3.3. Effect of Cr Content on the Enhancement of Corrosion Resistance

According to the above experimental results, the highly enhanced corrosion performance was achieved in the case of the RNO film on 316L SS. Although metal cations were further oxidized after the processing, the long-term corrosion resistance could not be attributed to Cr⁶⁺ because of its reduction to the equilibrium state during the subsequent immersion in 0.6 M NaCl solution (Figure S3). Furthermore, the enhancement in corrosion resistance was also observed in the case of low Cr martensitic SS such as 410 SS. As shown in Figure 4a, the RNO alloy exhibited a similar polarization behavior to the RNO 316L SS in 0.6 M NaCl solution (Figure 3a), and the reduction in the anodic current density after 1 h of processing could reach nearly three orders of magnitude with a significant increase in the pitting potential. However, the enhancement could not be observed in the case of Fe-Cr alloys with Cr contents below ~10.5 wt.%, such as Fe-9Cr. In addition, the enhancement was not observed in 6% FeCl₃ solution (not shown here), which is too corrosive for the RNO film. Therefore, it was suggested that the stability of the film related to chemical composition should be the precondition under harsh environments. The chemical layered structure as revealed by EDS mapping (Figure 1a) and Cr 2p XPS spectra indicated that the growth process could not enrich Cr cations in the RNO film. In a word, the enhancement of corrosion resistance associated to the critical Cr content suggested that the thickened continuous Cr₂O₃ layer (2–3 nm) on 316L SS might have originated from the already existing Cr₂O₃ layer in the native film (the thickness should be less than 2 nm, otherwise the layer should be observed by HR-EDS mapping), although this ultrathin layer in native film has not been observed directly using HR-EDS mapping. When the Cr content in the alloy is below the critical value, the rapid increase of FeO_x complexes (Figure 2a) may disrupt the distribution of CrO_x film and break their continuity during the subsequent treatment. Therefore, the treated Fe-Cr alloys with the Cr content below ~10.5 wt.% could not survive in 0.6 M NaCl solution due to the discontinuity of the Cr₂O₃ layer.

3.4. Improvement of Film Quality by Plasma Processing

As shown in Figure 4b, the enhanced corrosion resistance after 1 h of processing could be also found in Fe-Cr alloys with varying Cr contents (0 wt.%, 9 wt.%, 12 wt.%, and 17 wt.%) in borate buffer solution (weak corrodibility). In this electrolyte, the anodic current density barely depended on the Cr content but was entirely related to the quality of the modified film (note that anodic current density of pure Fe was also decreased by the treatment). On one hand, the further oxidation could have greatly decreased the anodic reaction rate at the film–electrolyte interface owing to the reduction in the metallic atom content in the native film since there were no XPS signals from metals after the processing (Figure 2 and Figure S4). On the other hand, the thickening of the oxide film could have further slowed down the diffusion rate of ions in the film, but the hindering effect was obviously limited. Given a notable decrease in the anodic current density in 0.6 M NaCl solution (Figure 3a) with increasing treatment time and the well-defined chemically ordered structure of the RNO film, the enhanced film quality might be associated with the decrease of defect amount because of the unique kinetic growth of such film. In addition, there were no changes in the transpassive potential. It is indicated that the anodic behavior of the RNO sample is closer to a native film passivated metal rather than a coating-enhanced one; for example, the distribution of potential drop on an electrode.

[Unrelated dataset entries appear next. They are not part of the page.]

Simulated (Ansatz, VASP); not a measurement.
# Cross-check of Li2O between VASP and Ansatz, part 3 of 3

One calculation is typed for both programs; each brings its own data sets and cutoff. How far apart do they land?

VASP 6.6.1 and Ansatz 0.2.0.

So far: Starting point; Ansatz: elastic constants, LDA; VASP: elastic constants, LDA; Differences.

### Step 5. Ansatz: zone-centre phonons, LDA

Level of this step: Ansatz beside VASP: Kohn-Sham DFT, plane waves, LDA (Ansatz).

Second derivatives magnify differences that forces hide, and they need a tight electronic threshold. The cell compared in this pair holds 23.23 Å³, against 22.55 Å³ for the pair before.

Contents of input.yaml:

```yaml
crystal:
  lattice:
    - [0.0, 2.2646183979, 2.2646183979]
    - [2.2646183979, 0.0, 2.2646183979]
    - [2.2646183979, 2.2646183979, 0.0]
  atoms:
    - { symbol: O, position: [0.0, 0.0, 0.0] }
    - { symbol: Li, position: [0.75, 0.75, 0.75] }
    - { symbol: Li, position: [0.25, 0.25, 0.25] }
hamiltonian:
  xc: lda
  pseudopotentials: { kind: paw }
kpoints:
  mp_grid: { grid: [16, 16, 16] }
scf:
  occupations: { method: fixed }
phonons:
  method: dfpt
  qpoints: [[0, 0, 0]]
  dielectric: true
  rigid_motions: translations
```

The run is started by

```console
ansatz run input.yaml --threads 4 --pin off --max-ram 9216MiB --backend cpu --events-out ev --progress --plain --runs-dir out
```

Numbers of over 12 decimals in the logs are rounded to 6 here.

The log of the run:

3.5. Electrically-Driven Growth of the Film at Low Temperature

The structure and quality of the RNO film are related to the growth kinetics. As mentioned above, the negative shift in the binding energy for RNO samples varied with treatment time and storage time, and one of the largest displacements (1.9 eV) was observed in a 10 h sample (Figure 5a). The negatively charged sample indicated that an electric field of ~1.3 × 10⁶ V cm⁻¹ formed within the RNO film (1.9 eV divided by 15 nm according to [16]; the true electric strength should be greater than it because of the charge loss during transferring), which was very close to the critical electric field for inducing a further growth of the oxide film at low temperatures. [17] The process was conducted at room temperature under ambient conditions, and the temperature of alloy surface during processing was kept at 90–110 °C [11]. Meanwhile, the growth of the RNO film was self-limiting, similarly to the native film, as shown in Figure 5c. Therefore, the growth of the RNO film might have conformed to the Mott model of metal oxidation at low temperatures, according to which the growth of the native film is kinetically driven by a self-established electric field (Mott potential), as illustrated in Figure 5d. [18,19,20,21] In addition, this dramatic shift disappeared after the sample was washed with ultrapure water (Figure 5b), indicating that some species with negative charges adsorbing on the metal surface might lead to the electric field during processing. The main products generated by DBD could be O₂⁻·(H₂O)_n, CO₃⁻·(H₂O)_n, O₃⁻ ·(H₂O)_n, NO₃⁻, etc. [22] It is speculated that these active negative ions adsorb on metal surface, forming an electric field within the oxide film due to electrostatic induction and leading to the further oxidation of the alloy as well as the film growth. Moreover, the metal oxide film with the thickness of several nanometers usually exhibits defect-free features under electromigrative annealing due to the Mott potential. [4] Here, compared with the rapid growth of the native film, cations in the RNO film had a sufficient time for electromigration according to their respective migration rate during the film growth. Thus, the number of defects within the RNO film should be much lower than in the native film owing to the constant electric field on the metal surface.

4. Conclusions

Inspired by the native passive films on the metal surface, we successfully restart the growth of the passive film on the 316L SS surface via mild low-temperature plasma processing. The main conclusions can be drawn as follows: (1) The anodic current density of the modified 316L SS decreased by two orders of magnitude and the pitting potential increased by 400 mV in 0.6 M NaCl solution (25 °C). (2) The films with thicknesses of 5 to 15 nm were amorphous and possessed a well-defined layered and chemically ordered structure. (3) The enhanced corrosion resistance in 0.6 M NaCl solution could be achieved in Fe-Cr alloys with Cr contents above ~10.5 wt.%, indicating that the continuous Cr₂O₃ layer in the film is a prerequisite for protection under corrosive conditions. (4) Compared to the rapid growth of the native film, electromigrative annealing resulting from a slow self-limiting growth enabled one to hinder the formation of defects in the film, which was also attributed to the enhanced protectiveness. (5) The strategy proposed in this study can be extended to other metals and alloys, providing new respects in the fabrication of super-anticorrosive and high-quality ultrathin metal oxide barriers.